Deer Habitat in a Squirt Bottle part 2: Tools, Teams and Techniques

January 27, 2021 By: Lindsay Thomas Jr.

Removing surplus or non-native trees and shrubs to restore sunlight to the ground, fueling a rebirth of deer forage and cover, is a great way to rapidly improve deer habitat. Dr. Craig Harper of the University of Tennessee calls the technique Forest Stand Improvement (FSI), but it’s not as simple as cranking a chainsaw and dropping the nearest tree. Selecting the right trees to remove and to leave is very important.

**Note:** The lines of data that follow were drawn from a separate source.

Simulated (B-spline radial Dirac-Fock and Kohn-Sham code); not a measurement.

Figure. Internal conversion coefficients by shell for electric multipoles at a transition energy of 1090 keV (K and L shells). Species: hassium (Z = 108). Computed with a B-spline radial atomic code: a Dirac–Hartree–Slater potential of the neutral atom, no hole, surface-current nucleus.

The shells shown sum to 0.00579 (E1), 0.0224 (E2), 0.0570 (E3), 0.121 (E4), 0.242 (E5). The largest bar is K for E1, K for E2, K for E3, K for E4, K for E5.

In Part 1 of this two-part article, I talked about that selection process. If you didn’t read it yet, start there. I’ll pick up from the end of that article by going into greater details about tools, techniques and other things I’ve learned through experience.

The Ideal Saw

In a word: lightweight. The best chainsaw for this work is one that will not wear you out. You’ll be on the move constantly in your selected FSI patch, girdling large trees and dropping smaller ones, so a smaller, lighter saw designed for pruning and light yard work will be best, because you’ll be able to work longer without needing to rest.

Personally, I use a Stihl MSA 120-C, which is a cordless saw with a rechargeable battery. It weighs only 8.4 pounds. I have worked steadily with it in the woods for over 2½ hours without needing to recharge, and it is excellent for girdling trees. It can do anything I need except felling cuts on very large trees, but that’s rarely necessary in FSI. You can see it in the photo below with the stumps of an invasive Chinese tallow tree I killed.

A lightweight saw like this Stihl rechargeable is ideal for FSI because you can work longer in your FSI patch without needing to rest.

The Girdling Technique

Step up to the tree while standing (there’s no need to girdle the tree down low unless it’s forked low, and it’s less safe to run a saw while bending). Holding your saw at a comfortable height, place the top of the bar against the tree. This way, you are cutting with the side of the chain that is moving away from you, which pulls the saw bar into the tree instead of pushing it toward you. It also sprays wood chips away from you.

Holding the saw firmly in both hands, walk around the tree while cutting a shallow groove. You don’t need to push or try to cut deep; the pull of the saw will take care of this. You only need to cut into the cambium layer, just inside the bark. Connect the ends of the girdle to completely sever the cambium layer.

Always make sure you have a clear path completely around the tree before you start cutting. You don’t want to trip, stumble or get tangled in vines and fall with a running chainsaw in your hands. Some trees are crowded among other trees and impossible to girdle easily, and you may have to finesse the work. Take your time, and be careful. Kickback often happens when a running chain contacts another object you aren’t aiming to cut, especially at the nose or end of the saw bar.

Girdling takes a little practice. It doesn’t require a lot of force or throttle unless your saw is extremely dull. After a few tries, you’ll be doing it quickly and easily, but always put safety first. The short video below shows you the girdling technique and just how quickly a two-person team can girdle and treat a single tree (about 15 seconds).

Two-Person Teams

You can do FSI alone, but you’ll have to swap constantly between the saw and the squirt bottle. I’ve found FSI goes much faster for a two-person team: one to operate the saw, one to treat trees with the squirt bottle.

With two-person teams, stay in close proximity, because you’ll need to communicate. If you identify and cut a tree to make a mineral stump (see Part 1), you don’t want your partner to spray the stump with herbicide. Since everyone should be using hearing protection around the chainsaw, a signal system is helpful.

If you’re the saw operator, be mindful of your partner’s location when dropping any small trees to the ground. If you’re the squirt-bottle operator, be mindful of wind direction: Don’t drift herbicide mist into your own face or downwind into your partner’s. Of course, don’t spray herbicide in high winds, but there is almost always a slight breeze that may cause some drift.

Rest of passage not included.